GLBTQ author visits Boxcar, promotes book

By Melissa Wasserman

In a small room lined with shelves and tables holding various books, one book, “Travels in a Gay Nation: Portraits of LGBTQ Americans” by Philip Gambone, had all the readers’ attention.

Award-winning writer and teacher Gambone visited Boxcar Books in Bloomington, Ind. on Friday night, an event sponsored by BloomingOUT on WFHB and IU GLBT Support Services.

At the Sixth Street venue, Gambone read the introduction of his most recent book. Participants of various sexual orientations joined in a question-and-answer session following the reading.

“The turnout was great, and the questions were wonderful,” Gambone said. “I hope the crowd got a little sense of my personality — about the personality behind this book, about the enthusiasm behind this book. I hope that in the excerpt that I read from the introduction, they picked up a little bit about what my goals were for the book, how I went about doing the book, who I saw as the audience for the book.”

Gambone is an essayist, journalist and fiction writer hailing from Massachusetts and has written three other GLBTQ-based books.

Along with writing, he has taught English at the University of Massachusetts, Boston College and the Harvard University Extension School.

“Travels in a Gay Nation: Portraits of LGBTQ Americans” is a book of various profiles of people in the GLBTQ community.

Gambone traveled to different parts of America, candidly interviewing people about their lives.

Celebrities included in the book are David Sedaris, George Takei, Barney Frank and Tammy Baldwin.

Less familiar voices include a retired Naval officer, a transgender scholar and “drag king,” a Princeton philosopher, two opera sopranos who happen to be partners, an indie rock musician, the founder of a gay fraternity and a pair of Vermont garden designers.

Altogether Gambone interviewed 102 people, he could only publish 44 interviews. He said it was difficult to choose which stories made the cut.

In the end, he mainly focused on showcasing diversity and sharing untold stories.

“Some people who have been really well profiled in the past — (I) cut them,” Gambone said. “(I was looking for) diversity in whatever way you could measure it: age, geography, occupation, race, religion, ethnic group — any way I could cut it.”

The project began in summer 2007. The author traveled for two years across America. He started by sending letters to potential participants, introducing himself and asking them to speak.

Gambone said he also used Google as a tool to find places to visit and people to interview, typing in searches such as “gay Chicago” or “gay Austin.”

“‘Gay Chicago’ was the best because … Tracy Baim, who publishes the Windy City Times, put together this enormous website in which she interviewed gay/lesbian Chicagoans,” Gambone said. “I browsed the website and came up with names of people I wanted to profile in the book.

“‘Gay Austin’ was another one. I really wanted to go to Texas.”

Face-to-face interviews with permission to use first and last names was a must for each profile, as Gambone was determined to get more than just a voice. Seeing the interviewee in some sort of environment was  alsoimportant.
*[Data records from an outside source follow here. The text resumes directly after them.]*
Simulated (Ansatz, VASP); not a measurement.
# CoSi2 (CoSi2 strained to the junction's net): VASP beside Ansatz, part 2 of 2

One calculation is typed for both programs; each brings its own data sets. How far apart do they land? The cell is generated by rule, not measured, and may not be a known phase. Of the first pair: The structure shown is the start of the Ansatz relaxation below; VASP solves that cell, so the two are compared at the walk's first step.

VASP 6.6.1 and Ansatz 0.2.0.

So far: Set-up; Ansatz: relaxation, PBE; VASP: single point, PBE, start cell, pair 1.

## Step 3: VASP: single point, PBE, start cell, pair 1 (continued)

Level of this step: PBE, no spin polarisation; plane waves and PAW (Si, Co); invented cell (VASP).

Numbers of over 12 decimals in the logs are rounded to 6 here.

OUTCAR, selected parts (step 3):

“I interviewed people in their homes, in their offices, in hotels, outside on picnic tables, in their workplace, wherever we needed to meet,” Gambone said.

To research, Gambone studied each interviewee and how he or she creates his or her identity.

“If they were a writer I read their work, if they were a musician I listened to their music, if they were a filmmaker I watched their films, if they were a historian I read their books, if they were a politician I tried to familiarize myself with their political record,” he said.

An average of 20 to 30 hours of review was done prior to each interview.

Because each person was different, the sets of questions were specifically tailored to each participant — though each discussion started the same: “tell me something memorable about your childhood.”

From that question a theme emerged.

Personality, story, anecdote, humanity, pride and strength were all qualities the author wanted to capture from each person.

Never bored by a story, he said he heard tales with laughter, tears and emotions in between.

After the event, Gambone stayed to speak to patrons and sign copies of his book.

IU student Samuel Buelow came to the event 20 minutes early and was the first guest to arrive.

He said he was attracted to the reading because of its description and especially because of the popular names featured within it.

“I thought I’d go and see what it was like, and it was really kind of a surprise,” Buelow said. “Just the stories in general and this idea of this compilation of stories is just exciting to me.”

From what Gambone read, the book sounded interesting, Buelow said. As a result, Buelow left the bookstore with a signed copy in hand.

This particular book hit shelves in June 2010. Though a second volume is not in the works, writing one is a hopeful thought — Gambone said he has 58 more interviews he’d like to see published.

“I didn’t approach this book with an agenda; I didn’t approach this book with a thesis; I didn’t approach this book with an ax to grind,” Gambone said. “The only agenda was: Let me get as diverse a range of stories as possible.”